Here are the main problems with this statement:
1) The United States has spent years working to avoid a diplomatic end, blocking U.N. efforts, rejecting Russian proposals, and flooding the area with weaponry. The United States isn't trying to end the war in order to defeat ISIS; it's trying to remove Assad in order to weaken Iran and Russia and to eliminate a government that doesn't choose to be part of U.S. empire.
2) ISIS hasn't grown simply by exploiting a war it wasn't part of. ISIS doesn't hope to halt U.S. attacks. ISIS put out films urging the United States to attack. ISIS uses terrorism abroad to provoke attacks. ISIS recruitment has soared as it has become seen as the enemy of U.S. imperialism.
3) Attempting diplomacy while attempting to wipe someone off the face of the earth is either unnecessary or contradictory. Why end the root causes of terrorism if you're going to destroy the vile barbarous people engaged in it?

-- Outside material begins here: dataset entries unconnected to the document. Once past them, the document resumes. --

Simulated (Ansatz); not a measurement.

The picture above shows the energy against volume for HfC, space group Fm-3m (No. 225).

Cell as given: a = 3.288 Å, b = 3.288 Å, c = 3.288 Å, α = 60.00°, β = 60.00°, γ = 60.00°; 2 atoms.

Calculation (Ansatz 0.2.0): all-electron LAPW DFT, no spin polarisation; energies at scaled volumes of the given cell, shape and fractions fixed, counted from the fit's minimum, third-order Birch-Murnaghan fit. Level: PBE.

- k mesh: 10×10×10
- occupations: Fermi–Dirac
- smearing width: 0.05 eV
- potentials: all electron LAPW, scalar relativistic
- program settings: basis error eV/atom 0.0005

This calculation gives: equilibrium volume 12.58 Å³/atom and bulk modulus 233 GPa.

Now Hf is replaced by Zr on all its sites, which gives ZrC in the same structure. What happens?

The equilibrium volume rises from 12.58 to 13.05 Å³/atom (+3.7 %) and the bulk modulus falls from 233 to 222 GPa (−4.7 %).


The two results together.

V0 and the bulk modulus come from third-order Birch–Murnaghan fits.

The points that focusing on Assad is at odds with focusing on ISIS, and that attacking ISIS or other groups with missiles and drones does not defeat them, are points made by numerous top U.S. officials the moment they retire. But those ideas clash with the idea that militarism works, and with the specific idea that it is currently working. After all, ISIS, we are told, is eternally on the ropes, with one or more of its top leaders declared dead almost every week. Here's President Obama on March 26: "We’ve been taking out ISIL leadership, and this week, we removed one of their top leaders from the battlefield – permanently." I consider the term "battlefield" itself a lie, as U.S. wars are fought from the air over people's homes, not in a field. But Obama goes on to add a real doozie when he says: "ISIL poses a threat to the entire civilized world."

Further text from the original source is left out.